Experts predict that consumer demand, already growing at 60 percent a year, will start to exceed supply as early as 2010 because of more people working online and the soaring popularity of bandwidth-hungry Web sites such as YouTube and services such as the BBC's iPlayer.
The internet is software running on hardware, that hardware is constantly being upgraded and replaced. The internet will only run out of bandwidth when its replacement comes along and people stop investing.
I'd be more concerned about running out of IP addresses. Besides, as far as I'm concerned the British infrastructure is already failing to rise to the next generation of internet gubbinry. BT: Sticking their head in the sand* since 1980.
Dog Pants wrote:I'd be more concerned about running out of IP addresses. Besides, as far as I'm concerned the British infrastructure is already failing to rise to the next generation of internet gubbinry. BT: Sticking their head in the sand* since 1980.
*Or up their arse
More accurately: BT, Using corporate management to the full extent to live by the motto "We don't have to do anything yet, wait a bit longer" since they were privatised and lost the government money to spend on fun things.
BT are thinking about switching to fibre to the home. You know fibre - the thing Telewest/NTL/Virgin have been using for ten years, the 90s technology now superceded by gigabit.
i still cant believe BT's whole "21C" thing is just playing catch up to LLU services like Easynet and Be. THAT IS NOT A SOLUTION, it was a stopgap.
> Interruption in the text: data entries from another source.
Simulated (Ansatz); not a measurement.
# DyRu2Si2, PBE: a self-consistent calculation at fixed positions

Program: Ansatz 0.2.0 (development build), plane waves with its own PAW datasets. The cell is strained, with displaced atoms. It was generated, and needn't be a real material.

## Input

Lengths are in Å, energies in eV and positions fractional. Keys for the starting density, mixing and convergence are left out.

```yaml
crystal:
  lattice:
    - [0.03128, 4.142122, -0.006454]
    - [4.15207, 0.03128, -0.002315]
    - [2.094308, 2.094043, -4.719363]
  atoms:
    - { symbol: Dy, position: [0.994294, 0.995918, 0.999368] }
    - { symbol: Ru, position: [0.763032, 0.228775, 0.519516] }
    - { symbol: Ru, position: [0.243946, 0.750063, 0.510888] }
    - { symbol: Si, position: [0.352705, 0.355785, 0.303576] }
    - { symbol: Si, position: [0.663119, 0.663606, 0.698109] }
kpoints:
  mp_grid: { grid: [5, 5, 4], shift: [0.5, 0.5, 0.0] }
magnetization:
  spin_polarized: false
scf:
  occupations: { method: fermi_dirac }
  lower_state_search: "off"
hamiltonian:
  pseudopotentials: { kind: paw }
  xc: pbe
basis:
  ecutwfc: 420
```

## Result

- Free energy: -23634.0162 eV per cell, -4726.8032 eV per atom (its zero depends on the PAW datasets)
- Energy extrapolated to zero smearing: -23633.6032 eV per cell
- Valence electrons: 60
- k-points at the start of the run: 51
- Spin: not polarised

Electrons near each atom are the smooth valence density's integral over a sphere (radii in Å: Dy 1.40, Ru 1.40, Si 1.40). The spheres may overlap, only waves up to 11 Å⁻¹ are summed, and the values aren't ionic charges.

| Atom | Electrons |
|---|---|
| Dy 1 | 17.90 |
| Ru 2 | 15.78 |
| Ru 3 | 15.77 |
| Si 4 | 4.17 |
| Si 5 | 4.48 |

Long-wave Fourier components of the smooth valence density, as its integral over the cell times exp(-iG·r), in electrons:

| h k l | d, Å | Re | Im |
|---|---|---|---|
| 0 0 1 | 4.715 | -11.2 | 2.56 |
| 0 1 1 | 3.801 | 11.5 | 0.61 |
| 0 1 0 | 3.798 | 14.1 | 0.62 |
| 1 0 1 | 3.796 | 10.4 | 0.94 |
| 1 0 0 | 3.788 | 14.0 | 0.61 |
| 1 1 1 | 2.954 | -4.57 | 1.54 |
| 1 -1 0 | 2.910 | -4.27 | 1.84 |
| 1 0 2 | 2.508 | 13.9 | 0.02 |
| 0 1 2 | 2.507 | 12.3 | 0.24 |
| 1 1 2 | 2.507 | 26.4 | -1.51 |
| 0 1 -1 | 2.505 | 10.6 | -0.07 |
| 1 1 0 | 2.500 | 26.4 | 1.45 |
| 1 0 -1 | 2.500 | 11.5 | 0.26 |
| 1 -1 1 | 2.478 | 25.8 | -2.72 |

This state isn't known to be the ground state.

I dont know why they didnt just skip that step seeing as it is already out of date, and go straight to fibre-to-the-home (which NTL doesnt do, despite its advertising bollocks. Get your NTL cable, uncrew it. Look at the pretty lights! no wait, thats copper. I admit though, that their coax is better than ancient phone line)
FTTH is expensive yes, but at least it is reasonably future proof, at least for now. Its just a case of enough demand, and people willing to pay for it.
Unfortunately, i dont think there are enough rich geeks out there in the grand scheme of things.